National Media Still Can’t Figure Out What Palin’s ‘One Nation’ Tour Is About
Sarah Palin is fired up and ready to go, but no one really seems to know where. Politico reports today that Palin has spent Memorial Day making visits to various historical sites but has kept most of the media out of the loop with the purpose of the tour, other than publicly stating that her vehicle wasn’t “a campaign bus” as news broke of her adding Iowa to her itinerary.
According to Politico‘s Andy Barr, Palin has “been unresponsive to reporter’s requests” or directed them to her website for updates, though nothing particularly interesting has yet to be found there. And then there is the little they have gotten out of Palin (well, other than her love of motorcycle exhaust):
Though Fox News captured Palin saying, as she got off the bus at one stop, that she thought a Republican could beat President Barack Obama in next year’s election, she has done little to encourage belief that the trip is a precursor to a 2012 run of her own.

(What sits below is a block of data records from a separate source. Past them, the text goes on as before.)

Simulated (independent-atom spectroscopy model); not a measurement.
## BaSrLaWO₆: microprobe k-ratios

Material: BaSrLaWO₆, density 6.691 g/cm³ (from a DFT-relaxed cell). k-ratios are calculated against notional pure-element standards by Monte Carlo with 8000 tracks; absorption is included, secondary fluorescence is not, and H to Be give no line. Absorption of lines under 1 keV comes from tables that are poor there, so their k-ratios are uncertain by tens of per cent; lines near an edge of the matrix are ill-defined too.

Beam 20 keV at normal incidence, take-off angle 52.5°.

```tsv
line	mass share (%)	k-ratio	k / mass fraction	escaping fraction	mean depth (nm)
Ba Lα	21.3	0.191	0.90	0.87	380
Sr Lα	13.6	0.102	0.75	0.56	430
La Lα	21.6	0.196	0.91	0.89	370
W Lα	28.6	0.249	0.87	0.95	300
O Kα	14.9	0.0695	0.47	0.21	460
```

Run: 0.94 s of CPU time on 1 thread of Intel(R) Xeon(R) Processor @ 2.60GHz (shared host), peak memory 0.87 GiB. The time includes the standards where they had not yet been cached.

“This isn’t a campaign bus,” Palin said, according to reports. “This is a bus to be able to express to America how much we appreciate our foundation and to invite more people to be interested in all that is good about America and to remind ourselves we don’t need to fundamentally transform America, we need to restore what’s good about America.”
That’s about all that she’s saying at most of her stops– some unannounced, others somewhat predictable– she is, after all, going on a tour of American history. While the addition of Iowa to the itinerary and her assertions that a Republican can wrest the presidency from President Obama indicate a desire to go out and rally voters for her cause, it becomes difficult to take her vague claims of not wanting to run seriously. On the other hand, there is nothing concrete on which to speculate that she is not merely trying to generate excitement among conservative voters for the Republican Party itself. In other words, like every other story this weekend, there is not enough concrete information to draw a conclusion, and it’s making for some shrugs and raised eyebrows all over the media– though that, of course, appears to be the intention.
Politico highlighted the confusion of, among others, Karl Rove, who called the tour a “rather unconventional style” of campaigning, and noted that CNN had reported on Palin fans going to the wrong historical sites trying to guess where she would pop up. Barr also spoke to Greta Van Susteren, who is following the One Nation Tour, but she said Palin’s people “don’t want the media following them, and that includes us.” Meanwhile, on Twitter, former and future TV host Keith Olbermann tried once again to catch Palin on a syntactical failure, correcting her use of “foundation” to “founding.” It is perfectly fair to assume that by “foundation,” Palin meant the foundation of moral and political principles on which conventionally American thought is based, and not necessarily the actual establishment of a nation.
And so the plot thickens, until Palin makes an obvious move towards or against beginning a campaign in sooth– a familiar pattern in this race, as the media has followed Donald Trump, Mike Huckabee, Mitch Daniels, and Jon Huntsman similarly.